Hello AV Foundation
Now that you have a high-level understanding of AV Foundation and some deeper insight into the details of digital media, let’s wrap up this chapter by having a little fun.
Mac OS X has long had the NSSpeechSynthesizer class, making it easy to add text-to-speech features in Cocoa applications. You can add similar functionality to your iOS apps using AV Foundation’s AVSpeechSynthesizer class. This class is used to speak one or more utterances, which are instances of a class called AVSpeechUtterance. If you wanted to speak the phrase “Hello World!” you could do so as follows:
AVSpeechSynthesizer *synthesizer = [[AVSpeechSynthesizer alloc] init]; AVSpeechUtterance *utterance = [[AVSpeechUtterance alloc] initWithString:@"Hello World!"]; [synthesizer speakUtterance:utterance];
If you ran this code, you would hear the phrase “Hello World!” being spoken in the default voice for your locale. Let’s put this functionality into action by building a simple app that will carry on a conversation with AV Foundation.

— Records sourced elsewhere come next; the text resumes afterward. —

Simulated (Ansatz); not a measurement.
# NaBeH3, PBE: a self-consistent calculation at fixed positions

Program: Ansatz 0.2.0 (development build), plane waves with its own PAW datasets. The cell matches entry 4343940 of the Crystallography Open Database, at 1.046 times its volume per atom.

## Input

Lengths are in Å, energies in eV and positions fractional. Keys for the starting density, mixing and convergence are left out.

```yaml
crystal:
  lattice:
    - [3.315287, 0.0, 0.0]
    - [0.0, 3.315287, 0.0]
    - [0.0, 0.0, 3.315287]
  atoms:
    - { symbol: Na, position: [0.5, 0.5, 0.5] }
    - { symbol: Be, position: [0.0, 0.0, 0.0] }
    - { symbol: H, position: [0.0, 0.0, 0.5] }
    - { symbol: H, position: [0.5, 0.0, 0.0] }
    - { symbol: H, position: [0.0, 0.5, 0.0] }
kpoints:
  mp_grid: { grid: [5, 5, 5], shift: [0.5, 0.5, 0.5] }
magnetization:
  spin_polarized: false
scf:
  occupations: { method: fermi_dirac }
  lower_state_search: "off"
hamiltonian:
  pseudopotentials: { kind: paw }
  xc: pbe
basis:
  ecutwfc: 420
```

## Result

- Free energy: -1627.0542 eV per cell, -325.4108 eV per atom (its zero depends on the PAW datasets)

All the projects you’ll build throughout this book have a “starter” and “final” version in the book’s sample code repository. The final version is the completed project and is ready to build and run. The starter version has the user interface and supporting classes completed and contains stubbed versions of the classes you’ll be developing. Additionally, most of the sample projects have the code factored in a way to isolate the AV Foundation code from the rest of the application. This will make it easy for us to stay focused on AV Foundation without getting bogged down in the user interface details; it also makes the sample apps accessible to you whether your primary experience is in OS X or iOS.
In the book’s sample code repository, you’ll find a starter project in the Chapter 1 directory called HelloAVF_Starter. Figure 1.10 shows this app in action.
Figure 1.10 Hello AV Foundation!
In the project you’ll find a class called THSpeechController. This is the class in which you’ll develop the application’s text-to-speech functionality. Listing 1.1 shows the interface for this class.
Listing 1.1 THSpeechController.h
#import <AVFoundation/AVFoundation.h> @interface THSpeechController : NSObject @property (strong, nonatomic, readonly) AVSpeechSynthesizer *synthesizer; + (instancetype)speechController; - (void)beginConversation; @end
This class has a simple interface with just a couple points to note. The header begins with an import of <AVFoundation/AVFoundation.h>, which is the umbrella header for the framework. This will be a common fixture in all the code you write throughout the course of this book. The key method in this class is beginConversation, which will kick off the text-to-speech functionality you’ll be building in a minute and put the app into action. Let’s switch over to the class implementation (see Listing 1.2).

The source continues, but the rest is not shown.